The Rev. Al Sharpton challenged young Black men to respect women and reminded them that two of the leading figures in the civil rights movement of the 1960s, Rosa Parks and Fannie Lou Hamer, were women.
One by one, 50 speakers called attention to contemporary issues like policing tactics and voter disenfranchisement to argue that in so many ways the country continues to struggle, as civil rights activist Reverend Al Sharpton put it, with “issues that have stood in the way” of fulfilling King’s dream.
Sharpton, the co-organizer of the march along with Martin Luther King III, the son of the slain civil rights leader, said that the Supreme Court’s decision in June to strike down a key anti-discrimination provision of the Voting Rights Act of 1965 was an example that the nation is moving in the wrong direction when it comes to civil rights.
“They are changing laws all over this country,” said Sharpton, the MSNBC host and founder and president of National Action Network, the civil rights organization he founded in 1991. “Congress needs to deal with what the Supreme Court has done.”
U.S. Attorney General Eric Holder credited King and the civil rights movement with training a spotlight on “a sacred and unmet promise” from America.
“Their march is now our march,” Holder said. “Our focus has broadened to include the cause of women, of Latinos, of Asian-Americans, of lesbians, of gays, of people with disabilities and of countless others across this great country who still yearn for equality, opportunity and fair treatment as we recommit ourselves to the quest for justice.”
Two days before Holder’s appearance at the march, the Justice Department went to court to block Texas’ tough new voter ID law, implemented after the Supreme Court gave its ruling on the 1965 Voting Rights Act.
“This morning, we affirm that struggle must and will go on until every eligible American has a chance to exercise his or her right to vote,” said Holder, who publicly recognized the sacrifice of King and others who assembled on the mall that sweltering August day in 1963. “But for them, I would not be the attorney general of the United States, and Barack Obama would not be president of the United States.”

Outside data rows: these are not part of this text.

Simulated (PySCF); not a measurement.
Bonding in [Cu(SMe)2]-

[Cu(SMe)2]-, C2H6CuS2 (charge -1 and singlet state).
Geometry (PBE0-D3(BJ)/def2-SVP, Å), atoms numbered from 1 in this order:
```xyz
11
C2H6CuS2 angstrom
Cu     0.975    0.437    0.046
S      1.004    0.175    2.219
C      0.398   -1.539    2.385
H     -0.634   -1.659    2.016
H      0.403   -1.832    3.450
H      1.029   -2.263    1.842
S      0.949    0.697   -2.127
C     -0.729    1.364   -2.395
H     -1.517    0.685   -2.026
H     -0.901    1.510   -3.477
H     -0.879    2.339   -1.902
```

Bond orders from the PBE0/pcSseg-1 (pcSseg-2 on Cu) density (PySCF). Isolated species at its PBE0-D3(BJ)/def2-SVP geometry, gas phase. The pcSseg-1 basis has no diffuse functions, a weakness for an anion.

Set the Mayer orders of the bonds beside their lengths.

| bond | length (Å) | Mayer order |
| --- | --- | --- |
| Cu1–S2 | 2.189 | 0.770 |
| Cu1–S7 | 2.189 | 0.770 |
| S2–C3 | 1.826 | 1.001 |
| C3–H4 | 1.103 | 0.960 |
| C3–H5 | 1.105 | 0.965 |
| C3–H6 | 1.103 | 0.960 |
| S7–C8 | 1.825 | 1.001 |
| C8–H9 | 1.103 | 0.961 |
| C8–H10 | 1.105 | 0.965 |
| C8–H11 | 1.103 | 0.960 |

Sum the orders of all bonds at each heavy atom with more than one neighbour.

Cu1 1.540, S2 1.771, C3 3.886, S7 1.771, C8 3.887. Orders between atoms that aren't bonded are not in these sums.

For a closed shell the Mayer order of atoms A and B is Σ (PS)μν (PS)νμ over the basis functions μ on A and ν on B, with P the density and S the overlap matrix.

Holder’s message resonated with Vivian Tisdale, a retired college professor who journeyed back to the memorial five decades after attending the original march.
“It’s important to understand that back in 1963 the focus was on jobs and justice. Sometimes we forget that,” said Tisdale. “Today, the focus is still on jobs and justice. The attacks on affirmative action and the deep cuts to financial aid and other support programs will mean that it will be harder for minority students to gain admittance into college and much harder for them to graduate, as a result of these vicious and mean-spirited attacks on the programs that have a proven track record.”
There were calls for the repeal of New York’s stop-and-frisk policy and the controversial Stand Your Ground laws.
“My father dreamed of a country where his children will not be judged by the color of their skin but the content of their character,” King III said, “but Trayvon Martin shows that we are still profiled.”
The parents of the slain 17-year-old Florida teenager later stood at the podium with Sharpton a month after George Zimmerman was acquitted of killing their son.
“We have to fight for our children,” said Sybrina Fulton, Martin’s mother.
U.S. Representative John Lewis, the last surviving speaker from the 1963 march, drew thunderous applause from the audience when he approached the podium.
“Fifty years ago, I stood right here in this very spot. Twenty-three years old, had all of my hair and a few pounds lighter,” said Lewis, who, in 1963, was chairman of the Student Nonviolent Coordinating Committee, the civil rights organization that was responsible for helping to organize sit-ins, freedom rides and the historic March on Washington.
“I come back here again to say, for the most part, those days are gone but we have another fight. We must stand up and fight the good fight as we march today for there are forces, people trying to take us back. No one’s gonna take us back. We cannot go back. I am not going to stand by and let the Supreme Court take the right to vote away from us. You cannot stand by. You cannot sit down. You got to stand up. Speak up. Speak out, and get in the way. Make some noise!”
Sharpton challenged young Black men to respect women and reminded them that two of the leading figures in the civil rights movement of the 1960s were women.
“Rosa Parks wasn’t no ho,” he said. “And Fannie Lou Hamer wasn’t no bitch.”
King III said that he and Sharpton have made plans to hold forums across the country to directly address the issues raised at the march.
“This is not the time for nostalgic commemoration,” he said. “Nor is this the time for self-congratulatory celebration. The task is not done. The journey is not complete. We can and we must do more.”
On Wednesday — the actual August 28 anniversary of King’s speech — President Obama will join former U.S. Presidents Clinton and Carter at a ceremony in D.C.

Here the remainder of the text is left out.